To: Tradelite who wrote (11865)7/30/2003 1:13:57 AM
From: Jim McMannisRespond to of 306849
 
RE:"Do you believe all the folks buying homes the last few years expect to make a killing on those properties in the near future?"

You'd better believe it...a lot expect to.

RE:"Are you saying no one should ever buy one again for the next 10 or 20 years "until the smoke clears"?"

No, but it troubles me that a lot of people could get underwater in a hurry.

RE:"Anyone who thinks this way (and that seems to be the general tone of discussion on this thread at times) has, in my opinion, fallen into the habit of regarding real estate ownership as something akin to stock ownership."

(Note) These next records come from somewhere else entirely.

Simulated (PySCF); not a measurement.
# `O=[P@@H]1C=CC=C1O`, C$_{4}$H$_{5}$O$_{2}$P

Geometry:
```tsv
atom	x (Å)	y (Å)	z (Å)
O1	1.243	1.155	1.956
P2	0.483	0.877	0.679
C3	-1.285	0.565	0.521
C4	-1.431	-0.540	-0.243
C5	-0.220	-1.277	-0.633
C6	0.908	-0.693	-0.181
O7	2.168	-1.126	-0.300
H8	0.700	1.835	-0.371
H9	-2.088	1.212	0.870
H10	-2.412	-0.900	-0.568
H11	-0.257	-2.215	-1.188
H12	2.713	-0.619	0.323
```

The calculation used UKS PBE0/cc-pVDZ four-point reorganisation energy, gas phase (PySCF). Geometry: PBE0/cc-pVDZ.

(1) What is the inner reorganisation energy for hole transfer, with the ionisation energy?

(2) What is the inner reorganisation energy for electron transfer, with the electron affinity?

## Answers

Surely there is a liquidity difference, a necessity difference and a tax entitlement difference. On the other hand RE prices are not immune to bubbles. I'd say a triple or more price increase in the last 5 years is bordering on the extreme. If you don't think RE can deflate just look at the 1920's in FL, the depressionary 30's, Texas in the mid eighties and even the early nineties especially in the early nineties California and currently in Silicon Valley and other tech centers in the west including the front range of Colorado. I won't even mention Japan, whose real estate market has declined for 10 years straight despite them not making "any more land".

Typically things adjust when the difference between the "haves" and "have nots" gets too wide. What we have now in real estate. It's what we had in the thirties.

RE:"I recall one fellow who asked me a long time ago on this thread about buying a $350K home in the western part of my county. I told him at the time that if he found something good that he liked, he ought to stop worrying about waiting for prices to fall and buy it, because if he didn't, someone else would. (Same advice I've given every buyer client for years.)"

That's fine but hind site is 20/20. If you tell someone to buy today and 2 years later the market has collapsed and they are underwater on their mortgage, and lose their job... are you going to help them out? H$ll no, because you'll be either out of a job or sitting in the RE office waiting for the phone to ring.